The Business Combination is accounted for as a reverse recapitalization with Legacy Grove being the accounting acquirer and VGAC II as the acquired company for accounting purposes. Accordingly, all historical financial information presented in the unaudited condensed consolidated financial statements represents the accounts of Legacy Grove. The shares and net loss per common share prior to the Closing have been retroactively restated as shares reflecting the exchange ratio established in the Closing.
Prior to the Business Combination, VGAC II’s public shares, and public warrants were listed on the New York Stock Exchange (“NYSE”) under the symbols “VGII” and “VGII.WS,” respectively. On June 17, 2022, the Company’s Class A common stock and public warrants began trading on (“NYSE”), under the symbols “GROV” and “GROV.WS,” respectively. See Note 3, Recapitalization for additional details.
Restatement of Previously Issued Unaudited Condensed Consolidated Financial Statements
The Company is restating its unaudited condensed consolidated financial statements for the six months ended June 30, 2022 included in this Amendment No. 1 on this Quarterly Report on
Form 10-Q/A.
Subsequent to the issuance of the Company’s unaudited condensed consolidated financial statements for the six months ended June 30, 2022, prior period misstatements were identified. The weighted-average shares outstanding used in computing net loss per share attributable to common stockholders, basic and diluted (“WASO”) for the six months ended June 30, 2021 which incorrectly did not give effect to the exchange ratio as prescribed by the Merger Agreement.
Based on ASC 805-40, Reverse Acquisitions, the equity structure of the accounting acquirer should be restated for prior periods using the exchange ratio established in the acquisition agreement. As a result of this error, the net loss per share attributable to common stockholders, basic and diluted, was materially overstated by $0.96 for the six months ended June 30, 2021.

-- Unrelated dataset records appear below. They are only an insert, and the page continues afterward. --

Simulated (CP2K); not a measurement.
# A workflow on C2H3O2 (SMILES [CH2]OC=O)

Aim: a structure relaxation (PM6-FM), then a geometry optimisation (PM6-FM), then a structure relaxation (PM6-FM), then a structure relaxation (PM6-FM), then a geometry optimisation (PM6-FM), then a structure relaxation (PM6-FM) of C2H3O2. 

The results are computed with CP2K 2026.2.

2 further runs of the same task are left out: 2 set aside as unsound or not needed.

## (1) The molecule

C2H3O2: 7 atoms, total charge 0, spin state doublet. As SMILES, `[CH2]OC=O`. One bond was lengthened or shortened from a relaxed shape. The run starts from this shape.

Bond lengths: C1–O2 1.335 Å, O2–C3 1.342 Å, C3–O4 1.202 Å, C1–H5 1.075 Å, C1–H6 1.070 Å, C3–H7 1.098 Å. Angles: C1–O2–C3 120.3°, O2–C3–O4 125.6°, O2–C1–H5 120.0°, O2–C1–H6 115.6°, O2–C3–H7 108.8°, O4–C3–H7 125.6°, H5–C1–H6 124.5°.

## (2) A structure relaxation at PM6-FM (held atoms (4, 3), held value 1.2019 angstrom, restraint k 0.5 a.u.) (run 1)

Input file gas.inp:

The Company determined that the unaudited condensed consolidated financial statements should be restated to reflect the application of the exchange ratio to the weighted-average shares used in computing net loss per share attributable to common stockholders for the six months ended June 30, 2021. The error had no impact on previously reported cash balances, net loss or operating cash flows as of or for the six months ended June 30, 2021.
Impact of the Restatement
The impact of the restatement on the condensed consolidated statement of operations for the six months ended June 30, 2021, is as follows:
Condensed consolidated statement of operations for the six months ended June 30, 2021
 
 
  
As Previously
Reported
 
  
Adjustments
 
  
As Restated
 
Net loss per share attributable to common stockholders, basic and diluted
  
$
(9.13
  
$
0.96
 
  
$
(8.17
Weighted-average shares used in computing net loss per share attributable to common stockholders, basic and diluted
  
 
7,277,677
 
  
 
848,070
 
  
 
8,125,747
 
1.
Description of Business
Grove Collaborative, Inc. (the “Company” or “Grove” or “Legacy Grove”), which was incorporated in Delaware and converted to a Delaware public benefit corporation in March 2021, is a digital-first, sustainability-oriented consumer products innovator specializing in the development and sale of household, personal care, beauty and other consumer products with an environmental focus. In the United States, the Company sells its products through two channels: a
direct-to-consumer
(“DTC”) platform at www.grove.co and the Company’s mobile applications, where the Company sells products from Grove-owned brands (“Grove Brands”) and third-parties, and the retail channel into which we sell products from Grove-owned brands at wholesale. The Company develops and sells natural products that are free from the harmful chemicals identified in the Company’s “anti-ingredient” list and we design form factors and product packaging that reduces plastic waste and improves the environmental impact of the categories in which we operate. The Company also purchases environmental offsets that have made it the first plastic neutral retailer in the world, and we plan to become
 
100
%
plastic-free by 2025.
On December 7, 2021, the Company entered into an Agreement and Plan of Merger with Virgin Group Acquisition Corp. II, a Cayman Islands exempted company (“VGAC II”), a special purpose acquisition company and Treehouse Merger Sub, Inc., a Delaware corporation and wholly owned direct subsidiary of VGAC II (“VGAC II Merger Sub”) whereby VGAC II Merger Sub will merge with and into Grove, with Grove surviving the merger as a wholly owned direct subsidiary of New Grove (the “Merger”).
Recapitalization
On June 16, 2022 (the “Closing Date”), the Company consummated the transactions contemplated by the Agreement and Plan of Merger, dated December 7, 2021, amended and restated on March 31, 2022 (the “Merger Agreement”), among Virgin Group Acquisition Corp. II, a blank check company incorporated as a Cayman Islands exempt company in 2020 (“VGAC II”), Treehouse Merger Sub, Inc. (“VGAC II Merger Sub I”), Treehouse Merger Sub II, LLC (“VGAC II Merger Sub II”), and Legacy Grove (“the Merger”). In connection with the Merger, VGAC II changed its jurisdiction of incorporation from the Cayman Islands to the State of Delaware and changed its name to Grove Collaborative Holdings, Inc (“New Grove”) (the “Domestication”), a public benefit corporation. On the Closing Date, VGAC Merger Sub II merged with and into Legacy Grove with Legacy Grove being the surviving corporation and a wholly-owned subsidiary of New Grove (the “Initial Merger”), and, immediately following the Initial Merger, and as part of the same overall transaction as the Initial Merger, Legacy Grove merged with and into VGAC Merger Sub II, the separate corporate existence of Legacy Grove ceased, and Merger Sub II continued as the surviving company and a wholly-owned subsidiary of the Company and changed its name to Grove Collaborative, Inc.(together with the Merger and the Domestication, the “Business Combination”).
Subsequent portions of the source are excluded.